Published on

Deep Pockets

Google Reddit AMA (2017)
Authors

The Google Brain team recently did a Reddit AMA, and I thought some comments were particularly interesting / crunchy.

Google AMA : Deep Pockets

Google's deep pockets :

(Question asked by EdwardRaff)

  • With companies like Google putting billions into AI/ML research, some of it comes out using resources that others have no hope of matching -- AlphaGo being one of the highest profile examples.
  • The [AlphaGo] paper noted nearly 300 GPUs being used to train the model.
  • Considering that the first model likely wasn't the one that worked, and parameter searches when it takes 300 GPUs to train a single model, we are talking about experiments with 1000s of GPUs for a single item of research.
  • ... ?

Answer by Google Brain's vincentvanhoucke :

I published something a bit rant-y on the topic here :

I often hear researchers complaining how Google tends to publish a lot about large-scale, comparatively dumb approaches to solving problems.

Guilty as charged: think about ProdLM and 'stupid backoff', or the 'billion neuron' cat paper, AlphaGo, the more recent work on obscenely large mixture of experts or the large-scale learning-to-learn papers.

The charges levied against this line of work is that they're inefficiently using large amounts of resources, not being 'clever', and that nobody else can reproduce them as a result.

But that's exactly the point!!

The marginal benefit of us exploring the computational regimes that every other academic lab can do just as well is inherently limited.

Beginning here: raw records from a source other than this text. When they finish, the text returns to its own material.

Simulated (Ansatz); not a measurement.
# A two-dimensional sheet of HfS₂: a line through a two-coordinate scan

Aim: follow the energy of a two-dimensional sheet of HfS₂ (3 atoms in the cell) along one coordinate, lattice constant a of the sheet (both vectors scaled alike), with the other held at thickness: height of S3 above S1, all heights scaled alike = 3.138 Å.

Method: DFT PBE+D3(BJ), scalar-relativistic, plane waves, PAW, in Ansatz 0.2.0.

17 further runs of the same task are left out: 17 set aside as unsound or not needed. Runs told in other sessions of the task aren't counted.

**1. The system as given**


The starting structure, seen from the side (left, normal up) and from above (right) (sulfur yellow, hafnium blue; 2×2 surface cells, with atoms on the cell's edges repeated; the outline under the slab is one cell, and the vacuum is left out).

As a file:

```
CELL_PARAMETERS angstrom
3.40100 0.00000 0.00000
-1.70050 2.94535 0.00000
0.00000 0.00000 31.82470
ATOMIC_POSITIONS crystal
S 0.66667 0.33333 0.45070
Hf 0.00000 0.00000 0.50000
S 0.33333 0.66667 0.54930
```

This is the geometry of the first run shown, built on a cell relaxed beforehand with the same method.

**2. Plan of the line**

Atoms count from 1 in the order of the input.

Better explore the frontier that few others have the resources to explore:

  • what happens when we go all out;
  • try the simple stuff first, and then if it looks promising we can work backwards and make it more efficient.

ProdLM gave us the focus on data for machine translation that made production-grade neural MT possible. The 'cat paper' gave us DistBelief and eventually TensorFlow.

That's not waste, that's progress.

Many great developments started as crazy expensive research, and became within everyone’s reach once people knew what was possible and started optimizing them. The first deep net to ever go into production at Google (for speech recognition) took months to train, and was 100x too slow to run.

Then we found tricks to speed it up, improved (and open-sourced) our deep learning infrastructure, and now everybody in the field uses them. SmartReply was crazy expensive, until it wasn’t.

The list goes on.

It’s important for us to explore the envelope of what’s possible, because the ultimate goal isn’t to win at benchmarks, it’s to make science progress.

Importance of Data :

(Question asked by MithrandirGr)

  • Arguably, Deep Learning owes its success to the abundance of data and computing power most companies such as Google, Facebook, Twitter, etc. have access to.
  • Does this fact discourage the democratization of Deep Learning research?
  • And, if yes, would you consider bridging this gap in the future by investing more in the few-shot learning part of research?

Answer by Google Brain's gcorrado :

More data rarely hurts, but it’s a game of diminishing returns. Depending on the problem you are trying to solve (and how you’re solving it) there’s some critical volume of data to get to pretty good performance... from there redoubling your data only asymptotically bumps prediction accuracy.

For example, in our paper on detecting diabetic retinopathy we published this curve which shows that for our technique, prediction accuracy maxed out at a data set that was 50k images -- big for sure, but not massive.

The take home should be that data alone isn’t an effective barrier to entry on most ML problems. And the good news is that data efficiency and transfer learning are only moving these curves to the right -- fewer examples to get to the same quality.

New model architectures, new problem framings, and new application ideas are where the real action is going to be, IMHO.

Comment

  • I'd also noticed the pattern of using excessive computation to prove that something was possible, followed by interation and innovation to make the model reasonably tractable.

  • In this light, it isn't the spectacle of huge resources being applied to a problem that is the main result - it's the proof-of-concept : Essentially the initial paper gives the green light to further experimentation, safe in the knowledge that the battle can be won using more resources.

  • With respect to the availability of data : In many applications, the 0-to-1 breakthrough doesn't need a huge dataset. After a certain point, the benefits of increasing training data size quickly diminish (for instance, Jeff Dean mentioned that Google Translate currently uses only 1/6th of the training data available).